Following Sheard J.’s decision to strike out the parties’ jury notices, the Appellant/Moving Party seeks an order from the Court of Appeal to stay this decision, pursuant to Rule 63.02(1)(b) of the Rules of Civil Procedure. The Court of Appeal dismisses the Appellant/Moving Party’s motion for a stay.
The Court of Appeal applied RJR-MacDonald Inc. v. Canada (Attorney General), 1994 CanLII 117 (SCC): “(1) is there a serious question to be tried (i.e., to be determined on the appeal); (2) will the moving party suffer irreparable harm if the stay is not granted; and (3) does the balance of convenience favour granting the stay?” (See para. 20). Significantly, the Court of Appeal noted the “overriding question” to be answered when applying the three-part test for obtaining a stay of a judgment pending appeal is “whether…it is in the interests of justice to grant a stay”. (See para. 21).

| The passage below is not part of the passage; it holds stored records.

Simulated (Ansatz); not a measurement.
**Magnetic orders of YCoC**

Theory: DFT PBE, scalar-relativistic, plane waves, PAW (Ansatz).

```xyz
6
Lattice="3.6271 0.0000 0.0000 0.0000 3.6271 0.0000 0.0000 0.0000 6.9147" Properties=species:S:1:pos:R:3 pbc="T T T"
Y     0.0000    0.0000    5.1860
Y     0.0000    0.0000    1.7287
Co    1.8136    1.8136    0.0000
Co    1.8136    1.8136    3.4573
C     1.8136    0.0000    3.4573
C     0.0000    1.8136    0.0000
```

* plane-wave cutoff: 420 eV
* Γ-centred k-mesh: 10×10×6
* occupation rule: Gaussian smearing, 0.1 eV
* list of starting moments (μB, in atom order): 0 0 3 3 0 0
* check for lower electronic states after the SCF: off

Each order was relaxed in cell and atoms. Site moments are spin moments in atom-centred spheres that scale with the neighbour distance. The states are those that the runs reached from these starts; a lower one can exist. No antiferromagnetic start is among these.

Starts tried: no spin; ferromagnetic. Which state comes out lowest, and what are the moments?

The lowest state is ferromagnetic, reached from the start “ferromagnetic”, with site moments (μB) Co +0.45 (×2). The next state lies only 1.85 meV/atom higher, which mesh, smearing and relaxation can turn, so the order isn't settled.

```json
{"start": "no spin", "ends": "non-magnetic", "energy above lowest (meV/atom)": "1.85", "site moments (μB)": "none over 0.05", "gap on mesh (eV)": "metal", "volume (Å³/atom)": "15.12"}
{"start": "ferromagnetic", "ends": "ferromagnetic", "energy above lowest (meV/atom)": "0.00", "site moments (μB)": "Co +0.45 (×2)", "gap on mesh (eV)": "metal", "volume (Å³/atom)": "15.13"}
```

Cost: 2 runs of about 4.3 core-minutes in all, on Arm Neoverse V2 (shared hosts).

With respect to the first aspect of the test, the Court of Appeal considered, inter alia, an interesting question relating to the jurisdiction of the Court to hear the motion itself. A question arose as to whether the striking out of a civil jury notice was interlocutory or final. At paras. 43-47, the Court of Appeal set out authorities which hold (or strongly suggest) that such an order is interlocutory, including Belende c. Greenspon, 2007 ONCA 448; Stoicevski v. Casement, 1983 CanLII 1679 (ON CA); and Ball v. Donais (1993), 1993 CanLII 8613 (ON CA). On the other hand, the Appellant/Moving Party argued that, since the right to a civil jury trial has been described in jurisprudence as a “substantive right”, the striking of a jury notice should be considered as final. (See para. 48). In support of this proposition, the Appellant/Moving party relied on Ball v. Donais, and Such v. Dominion Stores Ltd., 1961 CanLII 173 (ON CA), a decision in which a plaintiff was granted Leave to appeal to the Court of Appeal from an order striking out a jury notice. (See para. 49). The Court of Appeal distinguished that case on the basis the route of appeal had been contingent on statutory provisions since been repealed. (See para. 49).
Although the Court of Appeal determined Sheard J.’s order was “probably” interlocutory (see para. 50), the Court of Appeal ultimately declined to definitively determine that it was/was not. In doing so, the Court of Appeal adopted language from a recent decision – Fontaine v. Attorney General of Canada, 2020 CanLII 64770 (Ont. C.A.) – where Simmons J.A. wrote:
It is not for me, sitting as a single judge of this court, to determine whether this court has jurisdiction to entertain the appellants’ appeal. Nonetheless if I were persuaded that the Order under appeal was interlocutory, or even probably interlocutory, that would militate against granting the requested stay. (See as quoted at para. 41).
Accordingly, one key takeaway from the decision of the Court of Appeal herein is that, without arriving at a definite conclusion as to whether the order in question is final or interlocutory, the very fact that this is a question at issue may affect the outcome, making it less likely the stay will be granted.
With respect to what the Court of Appeal termed the “overarching consideration” in deciding whether or not to grant the stay, the Court observed: “…the Central South Region can make a judge available this coming Monday to try this personal injury case. If not tried then, the record shows that it will likely be over a year before the matter can return before a civil jury. That would be an unconscionable wait. The qualified right to a civil jury trial cannot dictate such a result, as it would be completely contrary to the interests of justice.” (See para. 78).
Counsel for the Moving Party: Todd J. McCarthy (Flaherty McCarthy LLP, Whitby) and Olivier Guillaume (Aviva Trial Lawyers, Oakville)
Counsel for the Responding Party: Allan Rouben (Allan Rouben Barrister & Solicitor, Toronto) Laura Hillyer and James Page (Martin & Hillyer Associates, Burlington)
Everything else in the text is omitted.